1 cup plus 1 tablespoon cold heavy whipping cream, divided
½ teaspoon vanilla extract
⅛ teaspoon lemon extract
1 tablespoon sanding sugar
Instructions
Preheat oven to 375°. Line a rimmed baking sheet with parchment paper.
In a large bowl, whisk together flour, sugar, baking powder, lemon zest, and salt. Using a pastry blender or 2 forks, cut in cold butter until mixture resembles coarse crumbs. Add white chocolate, stirring well.
In a small bowl, whisk together 1 cup cold cream, vanilla extract, and lemon extract. Add to flour mixture, stirring until a dough begins to form. Working gently, bring mixture together with hands until a dough forms. (If mixture seems dry and dough won’t come together, add more cream, 1 tablespoon at a time.)

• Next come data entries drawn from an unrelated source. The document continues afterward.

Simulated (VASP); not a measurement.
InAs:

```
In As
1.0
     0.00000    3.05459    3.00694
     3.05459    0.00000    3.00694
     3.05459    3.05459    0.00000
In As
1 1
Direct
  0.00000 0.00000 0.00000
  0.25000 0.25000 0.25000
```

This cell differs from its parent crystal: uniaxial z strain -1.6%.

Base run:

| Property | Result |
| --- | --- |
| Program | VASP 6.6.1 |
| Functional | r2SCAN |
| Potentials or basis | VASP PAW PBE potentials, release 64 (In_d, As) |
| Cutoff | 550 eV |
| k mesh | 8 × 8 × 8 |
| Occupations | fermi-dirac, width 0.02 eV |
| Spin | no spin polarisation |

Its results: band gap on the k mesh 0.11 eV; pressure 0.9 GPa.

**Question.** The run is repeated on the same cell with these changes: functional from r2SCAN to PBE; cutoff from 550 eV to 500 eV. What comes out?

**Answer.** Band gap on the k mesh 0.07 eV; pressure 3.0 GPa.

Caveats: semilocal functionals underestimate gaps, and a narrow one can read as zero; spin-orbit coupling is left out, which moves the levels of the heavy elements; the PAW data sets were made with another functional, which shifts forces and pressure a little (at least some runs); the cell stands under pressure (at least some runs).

Turn out dough onto a lightly floured surface, and knead gently until smooth by patting dough and folding it in half 4 to 5 times. Using a rolling pin, roll out dough to a ¾-inch thickness. Using a 2-inch fluted round cutter, cut 15 scones from dough, rerolling scraps as necessary. Place scones evenly spaced on prepared baking sheet.
Brush tops of scones with remaining 1 tablespoon cream and sprinkle with sanding sugar.
Bake until edges of scones are golden brown and a wooden pick inserted in center comes out clean, 16 to 18 minutes. Serve warm.